Finally, a naive definition for partition_sorted/4:

partition_sorted(Goal, List, True, False) :-
        partition_sorted_aux(List, Goal, True, False).

partition_sorted_aux([], _, [], []).
partition_sorted_aux([X|Xs], Goal, True, False) :-
        (       call(Goal, X)
        ->      True = [X|True0],
                partition_sorted_aux(Xs, Goal, True0, False)
        ;       True = [], False = [X|Xs]
        ).

This definition is naive because it only works properly if Goal succeeds or fails once without leaving behind choice points, and the input list is ground.

Answer 3

Here's my implementation using difference lists for better speed. It works pretty straighforwardly, takes a head from Chars, checks if H can be unified with any split char, if so, it creates a new word and add it into Bcu, if no, it will append the head to the end of Acu.

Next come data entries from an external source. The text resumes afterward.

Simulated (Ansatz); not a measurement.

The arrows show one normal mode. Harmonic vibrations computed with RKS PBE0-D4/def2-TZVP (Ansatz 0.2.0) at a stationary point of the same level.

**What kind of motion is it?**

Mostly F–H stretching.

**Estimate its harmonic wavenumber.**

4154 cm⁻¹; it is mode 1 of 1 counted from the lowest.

%split_words(+Chars, +Splits, -Words).
% it needs list of Chars, list of Split characters, and returns list of
% words.
split_words(Chars, Splits, Words) :-
  split_words(Chars, Splits, X - X, Y - Y, Words).
split_words([], _, [], Bcu, Words) :- listify(Bcu, Words).
split_words([], _, Acu, Bcu, Words) :-
  listify(Acu, W), add(Bcu, W, New), listify(New, Words).
split_words([H|C], Splits, Acu, Bcu, Words) :-
  member(H, Splits), !, listify(Acu, W), add(Bcu, W, New),
  split_words(C, Splits, X - X, New, Words).
split_words([H|C], Splits, Acu, Bcu, Words) :-
 add(Acu, H, New), split_words(C, Splits, New, Bcu, Words).

add(X - [I|Y], I, X - Y).

listify(X - [], X).